It's been more than three months since Grinstead disappeared, yet her presence is almost palpable in this small South Georgia town.
Last seen leaving a friend's cookout the night of Oct. 22, Grinstead was reported missing Oct. 24 when she didn't show up at school Monday morning.
"That day, nobody talked in the halls; nobody did anything," said Whitney Royal, a senior who took Grinstead's U.S. history class. "It was like the school was dead, because she wasn't here."
Despite several extensive searches by law enforcement and volunteers and smaller expeditions by family and friends, despite reward money that has now reached $200,000, the whereabouts of Grinstead remains a mystery.
Her disappearance has brought national attention to Ocilla, a town of 3,270.
CNN's Nancy Grace and Fox's Greta Van Susteren each have broadcast live from here, interviewing family members who have criticized the Georgia Bureau of Investigation and local law enforcement. That attention helped fuel rumors.
It's also left Wendy McFarland, Grinstead's teaching colleague, emotionally conflicted during each search for her friend.

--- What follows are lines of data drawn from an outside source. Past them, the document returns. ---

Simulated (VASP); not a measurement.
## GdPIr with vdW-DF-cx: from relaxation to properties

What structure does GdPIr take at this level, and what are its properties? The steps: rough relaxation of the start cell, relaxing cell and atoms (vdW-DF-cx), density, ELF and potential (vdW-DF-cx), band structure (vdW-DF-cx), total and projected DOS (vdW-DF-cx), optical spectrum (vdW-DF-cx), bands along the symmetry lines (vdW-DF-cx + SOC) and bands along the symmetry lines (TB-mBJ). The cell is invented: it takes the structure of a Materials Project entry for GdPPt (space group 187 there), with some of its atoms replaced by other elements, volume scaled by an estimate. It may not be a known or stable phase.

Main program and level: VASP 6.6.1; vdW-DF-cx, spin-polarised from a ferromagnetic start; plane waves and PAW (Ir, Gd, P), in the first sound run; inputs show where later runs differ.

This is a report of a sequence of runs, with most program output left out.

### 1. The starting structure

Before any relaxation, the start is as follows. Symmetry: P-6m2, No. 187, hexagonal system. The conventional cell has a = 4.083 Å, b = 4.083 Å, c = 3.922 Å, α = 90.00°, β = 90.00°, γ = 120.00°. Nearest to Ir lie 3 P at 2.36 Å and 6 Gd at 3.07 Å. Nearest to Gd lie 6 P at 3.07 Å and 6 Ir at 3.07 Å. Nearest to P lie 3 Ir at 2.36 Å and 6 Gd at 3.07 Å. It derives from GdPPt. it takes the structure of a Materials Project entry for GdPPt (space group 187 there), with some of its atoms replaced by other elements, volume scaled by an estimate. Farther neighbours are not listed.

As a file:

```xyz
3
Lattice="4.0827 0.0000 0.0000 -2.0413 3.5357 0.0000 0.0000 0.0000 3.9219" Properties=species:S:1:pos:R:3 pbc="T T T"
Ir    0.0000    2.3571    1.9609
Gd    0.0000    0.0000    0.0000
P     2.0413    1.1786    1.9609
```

"On one hand, you pray to God to find her, " McFarland said. "On the other hand, you pray to God you don't find her. It's very conflicting. We have to find her, for the family, the school, the community, her friends. Good, bad or ugly, we need a resolution."
For Anita Gattis, Grinstead's older sister who's become the family spokeswoman, it's all "indescribable."
"Sometimes, it's like this is a little snow globe at Christmas, with people and a little village, and it's like it's someone else's life. It's not. It's my family," she said.
The family — including Gattis' husband, Larry, a doctor whose practice is a little more than an hour away in Hawkinsville, their son Gabe, 13, and her mother, Connie — insist that Tara didn't simply leave town or disappear on her own.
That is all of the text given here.